Before the economic downturn, consumers were willing to gamble on new products and services. However, within the current economic climate, things have changed. According to the 2016 South African Customer Satisfaction Index (SAcsi) results, the top five positions are dominated by restaurant industry players. Customer Satisfaction is a measure of the brands that display the best overall quality, meet customer expectations and have the highest perceived value. Wimpy took the top spot and achieved a satisfaction score of 83,6 out of 100. How do they do it? They consistently deliver a quality product; you know what you’re getting as a consumer and the Wimpy experience is the same wherever you go.
Today, brands from all industries are facing one primary challenge: how to build a strong emotional connection with their consumers. Without that personal relationship, their names mean very little and business could suffer. A brand that is connecting strongly with consumers is Nike. They are masters at creating meaningful experiences by building platforms that open the door to relevant emotional connections and essentially help create brand advocates.
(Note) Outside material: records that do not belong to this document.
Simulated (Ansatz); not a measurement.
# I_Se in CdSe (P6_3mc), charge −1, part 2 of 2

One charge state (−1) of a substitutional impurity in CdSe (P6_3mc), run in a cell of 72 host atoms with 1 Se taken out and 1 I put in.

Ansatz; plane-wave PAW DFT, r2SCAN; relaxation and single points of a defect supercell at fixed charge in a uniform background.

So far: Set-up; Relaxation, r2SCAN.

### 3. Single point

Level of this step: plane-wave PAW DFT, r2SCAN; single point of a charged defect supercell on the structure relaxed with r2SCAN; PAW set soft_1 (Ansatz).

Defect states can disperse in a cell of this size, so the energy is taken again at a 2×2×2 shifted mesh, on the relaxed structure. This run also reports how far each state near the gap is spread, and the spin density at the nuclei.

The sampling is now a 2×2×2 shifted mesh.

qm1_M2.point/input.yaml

Ultimately, you don’t need to have a maths brain to know that consumer needs are constantly changing, and that expectations of value are changing with them. If you have an understanding of the marketing equations involved in delivering on your brand objectives, you have the means by which to evaluate how you’re doing. The key to successful evaluation is to tailor the variables in your equations to your category, your consumers’ needs and to your brand objectives, which hopefully reflect the business strategic intent.